Sierra Leone Diamond - the Good News


Freetown — The good news about Sierra Leone diamond exports is that it is getting better and yielding more revenue for the country. Thanks to the Kimberley Process Certification Scheme - a voluntary intergovernmental self-regulatory scheme for diamond exporting countries which came into force in January 2003. Named after the South African town in which the pact was negotiated in May 2000, the Kimberley Process is a worldwide certification scheme that seeks to regulate the international trade in rough diamonds and eradicate the link between blood diamond and civil wars. In essence, diamond-exporting countries should sell their diamonds only to other KPCS participating countries and certify that their diamonds are clean and blood-free.

Since Sierra Leone started participating in the scheme, there has been a whopping increase in government revenue from its diamond industry. This is evidenced in figures quoted in London-based magazine, the Economist, in its November 11-17, 2006 edition.

The Economist reports that in 1999, the Government of Sierra Leone realised a mere measly $1.2m from diamond exports. By contrast, the official Sierra Leone diamond exports for last year stood at about $140m.

The contrast cannot be more glaring. Better still, our government collects a ballpark figure of $7m from licences, royalties and taxes on diamond.

Early this week, the Network Movement for Justice and Development called upon the Government of President Kabbah to heighten its efforts on increasing domestic revenue collection so as to reduce the high dependency on donor funds. Clearly, if the progress in the diamond industry is emulated in other domestic revenue sectors, it would not be off the mark to suggest that sooner rather than later, Sierra Leone would be heading for a brighter future.

That's the hope. This is the realty. Despite the increased in this class of government revenue, it is believed that our national budget is anticipated to include an increase in donor funds as a budget item in 2007. That aside, many commentators have noted that the increase in government revenue is yet to benefit the ordinary Sierra Leonean. One theory upon which there is a near unanimity is that corruption remains a central factor that inhibits even greater revenue realisation from our diamond industry and the distribution of its proceeds through meaningful government targeted poverty reduction programmes.

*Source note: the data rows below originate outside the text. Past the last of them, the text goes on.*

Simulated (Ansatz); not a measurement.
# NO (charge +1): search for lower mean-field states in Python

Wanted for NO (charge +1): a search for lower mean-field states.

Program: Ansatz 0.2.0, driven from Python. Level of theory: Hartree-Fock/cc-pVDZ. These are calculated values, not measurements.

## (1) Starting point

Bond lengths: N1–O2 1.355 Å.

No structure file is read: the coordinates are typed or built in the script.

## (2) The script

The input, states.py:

Like the Economist, Global Witness (a UK-based non-governmental organisation which investigates the role of natural resources in funding conflict and corruption around the world) has just reported this November that in Sierra Leone KPCS experts assess the illicit trade to be between 15% and 20%. However, the Economist believes the real monetary value attached to smuggled diamonds from Sierra Leone is between $30m and $160m. This is partly attributed to our government's reluctance to use a digital-mapping system that could improve the country's poorly administered concession-licensing scheme. The current licensing scheme is believed to have been used by government officials to grant themselves diamond trading licences through some 2,000 small businesses using different trading names. This practice goes virtually unmonitored. Any digital-mapping system has the potential of identifying, among others, the proprietors or financial backers of those small businesses and the sources of their finances to engage in diamond trade in the first place. This is certainly something some government officials would not want to see happen for fear that it would expose them. Hence, the actual revenue which government could have realised from an effective monitoring system has been obstructed due to personal and not national interest.

Like in other countries, including Cote d'Ivoire, Ghana, Mali and Liberia, political will for effective implementation of the KPCS is waning. This problem cuts across diamond producing countries. Imagine Eugene Shannon, Liberia's new mines minister saying Liberia " is desperately in need of revenue and illicit mining will continue, you cannot control it completely". It is for this lacklustre official government attitude to corrupt and inefficient implementation of the KPCS that a meeting was held last week in Gaborone, Botswana supported by United Nations to put new zest into the Kimberley Process.

In Sierra Leone, we have seen evidence that progress is achievable. The government is asked to continue to demonstrate leadership in curbing corruption in the diamond industry and other domestic revenue sources.

It is only by so doing that poverty could be eradicated, better standard of living guaranteed for all Sierra Leoneans who have an inalienable right to benefit from the natural resources of the country. A successful government would like to see itself achieving these, if nothing else, and reducing the causes of inequality, friction and conflict.